I was just in Japan a few months ago. It was my fourth visit, but the first for my partner, who found the different departure melodies notable and a really nice, cute, joyful thing. We made a point to listen to them whenever we were taking a train somewhere (which was of course very often, multiple times per day). In a way it feels like a funny thing to have near top-of-mind when it comes to memories of a trip that was packed with so many fun activities.
Noticed the Okachimachi and Uguisudani (and several other) melodies are the same... is that correct, or is that a mistake on the site? I imagine it's hard to have a unique melody for every single station, so I expect there are some repeats throughout the transit system, but those two stations are so close together, it's a surprise that they'd be the same.

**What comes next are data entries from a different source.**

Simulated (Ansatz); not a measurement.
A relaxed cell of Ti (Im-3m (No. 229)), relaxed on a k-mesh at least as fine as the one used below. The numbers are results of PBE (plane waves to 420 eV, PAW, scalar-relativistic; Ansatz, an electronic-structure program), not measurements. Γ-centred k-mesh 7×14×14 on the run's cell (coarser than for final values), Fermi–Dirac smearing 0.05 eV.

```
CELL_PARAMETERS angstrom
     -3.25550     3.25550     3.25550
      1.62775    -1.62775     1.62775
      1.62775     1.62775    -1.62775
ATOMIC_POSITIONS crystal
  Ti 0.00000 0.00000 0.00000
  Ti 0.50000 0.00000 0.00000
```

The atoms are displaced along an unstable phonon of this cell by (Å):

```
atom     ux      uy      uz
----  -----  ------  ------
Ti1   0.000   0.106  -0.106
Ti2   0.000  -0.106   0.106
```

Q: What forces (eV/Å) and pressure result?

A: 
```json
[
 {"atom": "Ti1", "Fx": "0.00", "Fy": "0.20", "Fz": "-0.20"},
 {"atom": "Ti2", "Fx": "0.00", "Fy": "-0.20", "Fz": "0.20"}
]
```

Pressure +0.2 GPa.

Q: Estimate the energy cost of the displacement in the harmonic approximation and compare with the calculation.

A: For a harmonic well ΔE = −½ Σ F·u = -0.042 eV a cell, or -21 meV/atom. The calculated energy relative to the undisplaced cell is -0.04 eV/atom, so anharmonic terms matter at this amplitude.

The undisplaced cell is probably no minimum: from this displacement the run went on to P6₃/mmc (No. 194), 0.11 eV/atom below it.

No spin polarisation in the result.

Going off [0] where Okachimachi, Uguisudani, Nippori, Nishi-Nippori, Tabata, Sugamo, Otsuka, Mejiro, and Yoyogi are covered by the same lesson, I guess they must be?
There are multiple independent wiki sites on Japanese WWW documenting these things including historical changes and standard protocols as observed, for obvious reasons, in case anyone needs some data...
A couple of months ago, riding the subway through Ginza Station for the first time in a while, I noticed that the door-closing melody was from the 1949 song Ginza Kankan Musume [1, 2]. I’m normally not very familiar with Japanese pop music, but I happen to have the song on a playlist I listen to together with my five-year-old grandson. It brought a smile to my face, as it’s a cheerful, very slightly risqué song from the early postwar period, when Japanese popular culture was enjoying renewed freedom. It was fun to hear it in a subway station in 2025.
This probably has a philosophical underpinning in Animism, almost everything is anthropomorphized and given a "soul", personality. This has the affect of humanizing the most utilitarian parts of day-to-day life, commuting, a tax office, etc.
I made field recordings during my last stay in Tokyo. From those, I made a song for each station of the Yamanote line, using the Jingle in the prompt. The visuals were made similarly.
Thia give me PTSD flashback. My first job out of high school was bic camera. Those melodies are fun at station because they only play it when train is coming, but full blasting it 24/7 (including rest room) makes your brain go numb.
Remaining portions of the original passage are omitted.